The same was true for other waterfowlers in many parts of the state as the first big weekend of fall hunting arrived amid mild, cool mornings. The experimental five-day early teal season opened last Saturday, coinciding with the beginning of Minnesota's early goose season. Dove hunters and bear hunters opened their seasons Sept. 1. The main waterfowl seasons start Sept. 24 while the two-day youth waterfowl hunt takes place this weekend.

Steve Cordts, waterfowl specialist for the Department of Natural Resources, said early goose hunting has been predictably slow — hampered by reduced survival of goslings this spring. Adult birds are more wary of hunters than young ones.

"Not a ton of young geese this year … but pretty good numbers of teal," Cordts said.

Based on various field reports, he said southern Minnesota teal hunters probably fared the best. Still, good results were reported elsewhere, especially in the north-central region and west of there. Blue- and green-winged teal are early migrators, and last year's inaugural early season produced a 70% satisfaction rate for the 13,000 hunters who participated.

This year's turnout may have been lower because overall duck stamp sales through Labor Day were down about 12%, year over year. This year's water levels are generally better than a year ago, but water is still low in some areas.

"We had plenty of opportunities to shoot our limit, but we got enough,'' Jeremiah Davis said.

He and Jackson shot from their canoe on Saturday and Sunday mornings, harvesting a total of 14 bluewings. They shared the lake with plenty of hunters on Saturday morning, the elder Davis said, but only half as many hunters showed up on Sunday.

A hunter from the start

Jackson started hunting ducks seven years ago and tells his parents that waterfowl season is his favorite time of year. This summer he attended Woodie Camp in Fergus Falls, a famous youth camp for aspiring duck and goose hunters. He outscored everyone when it came to species identification. He also came home with a new duck recipe requiring an Asian fusion marinade and char-grilling. Duck is one of his favorite foods.

"When it was time for him to pack a hobo meal for scout camp, he chose duck hearts,'' Jeremiah said.

The father-son team would like to see the early teal season made permanent. Cordts said the decision will be made after one more year of observation to address concerns that early-teal hunters might be killing wood ducks, mallards and other non-target species. There are also worries about overharvest and potential conflicts with wild rice gatherers.

As was the case in 2021, DNR placed observers in "spy blinds'' throughout the state to measure compliance with teal-only regulations and a half-hour delay in shooting hours to help hunters better identify their targets. In the main duck season, shooting can start a half-hour before sunrise. The study period is required by the U.S. Fish and Wildlife Service.

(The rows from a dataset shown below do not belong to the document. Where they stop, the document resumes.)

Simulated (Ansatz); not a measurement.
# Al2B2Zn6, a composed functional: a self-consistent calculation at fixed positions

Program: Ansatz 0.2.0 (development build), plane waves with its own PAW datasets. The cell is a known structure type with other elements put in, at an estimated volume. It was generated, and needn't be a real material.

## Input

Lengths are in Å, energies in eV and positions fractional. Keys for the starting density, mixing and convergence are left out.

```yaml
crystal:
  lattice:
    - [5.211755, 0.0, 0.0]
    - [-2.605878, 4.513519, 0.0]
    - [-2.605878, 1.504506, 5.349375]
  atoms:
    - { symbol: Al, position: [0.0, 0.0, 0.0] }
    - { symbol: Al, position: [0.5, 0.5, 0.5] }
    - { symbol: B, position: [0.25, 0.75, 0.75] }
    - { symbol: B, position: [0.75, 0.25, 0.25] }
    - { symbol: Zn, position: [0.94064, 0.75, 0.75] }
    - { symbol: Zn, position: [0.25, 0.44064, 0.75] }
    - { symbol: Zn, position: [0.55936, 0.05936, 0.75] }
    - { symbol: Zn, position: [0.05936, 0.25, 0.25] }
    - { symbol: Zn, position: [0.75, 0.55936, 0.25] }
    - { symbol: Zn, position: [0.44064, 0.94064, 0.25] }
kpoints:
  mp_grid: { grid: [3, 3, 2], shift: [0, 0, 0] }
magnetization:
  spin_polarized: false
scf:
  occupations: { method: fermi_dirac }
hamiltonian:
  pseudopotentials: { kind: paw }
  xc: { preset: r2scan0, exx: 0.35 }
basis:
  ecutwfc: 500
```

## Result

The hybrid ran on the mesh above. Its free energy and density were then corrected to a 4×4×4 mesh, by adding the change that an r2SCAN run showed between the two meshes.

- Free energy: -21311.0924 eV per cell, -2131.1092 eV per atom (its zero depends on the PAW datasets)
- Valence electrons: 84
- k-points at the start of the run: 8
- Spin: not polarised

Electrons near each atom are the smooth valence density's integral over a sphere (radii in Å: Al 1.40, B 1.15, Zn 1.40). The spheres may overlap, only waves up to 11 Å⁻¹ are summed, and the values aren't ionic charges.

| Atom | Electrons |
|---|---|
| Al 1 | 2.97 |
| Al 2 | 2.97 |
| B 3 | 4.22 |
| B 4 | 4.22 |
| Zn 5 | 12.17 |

"We had plenty of people out in spy blinds," Cordts said. "Hopefully we will do three years of this and decide after that what happens. All the other states in our flyway have a teal season.''

A woman taking on teal

Megan DaMitz, 26, of Morristown is ready to make teal season an annual tradition. "It's just a fun way to kick off the fall,'' she said.

In her third year of duck hunting, DaMitz slept on the edge of a swamp last week on the eve of opening day. She was accompanied by her boyfriend, Dylan Brody, and their friend Dan Stroh.

Their chosen hunting location on public land in Rice County was devoid of other hunters this year, and water levels were down compared to a year ago. But ducks were circling their decoys before dawn — lots of ducks, DaMitz said.

"By shooting time, we were surrounded by ducks,'' she said. "It's great because you sort of watch the whole world wake up around you.''

The group bagged eight blue-winged teal, half of which were shot by DaMitz. "I got the first one of the season and I shot four,'' she said. "It's fun to get started early in the season.''

Brody said DaMitz is trying to recruit other women into the sport. Part of the attraction for them is getting closer to nature and making meals from the kill.

"It's fun to harvest ducks, but watching them just be ducks in a decoy spread is a pretty cool thing,'' Brody said.

In written reports this week by DNR conservation officers, there were lots of accounts of good teal hunting beyond southern Minnesota.

In the Elbow Lake area, northwest of Alexandria, most hunters encountered by Conservation Officer Ryan Brown were lucky enough to get their daily limit. Similar results were seen a little farther north around Fergus Falls by Conservation Officer Andrew Goodman.

"A high number of teal hunters were checked with limits the first two days of the season while early goose hunters checked were nearly skunked," he wrote.

But even in southern Minnesota, success was spotty. Conservation officers in the Mankato area and Slayton said low water levels reduced the number of huntable sloughs.

"Early goose and teal hunters had little success over the openers,'' Conservation Officer Jamie VanThuyne reported Tuesday. "Hunters reported seeing fewer birds than they expected. Low water … made access difficult and caused certain areas to be crowded.''

Josh Moriarity of Claremont was among the fortunate. Equipped with four kayaks, he led his wife, Amy, and their sons Hunter, 14, and Bo, 11, to Rice Lake in southern Minnesota on Opening Day.

A year ago, the family limited out on teal for three days in a row. This year, the weather was almost too nice, Moriarity said. Still, they harvested nine teal and one goose in an early-morning hunt that lasted until 11 a.m.

"It's a another great opportunity to get the family out,'' he said.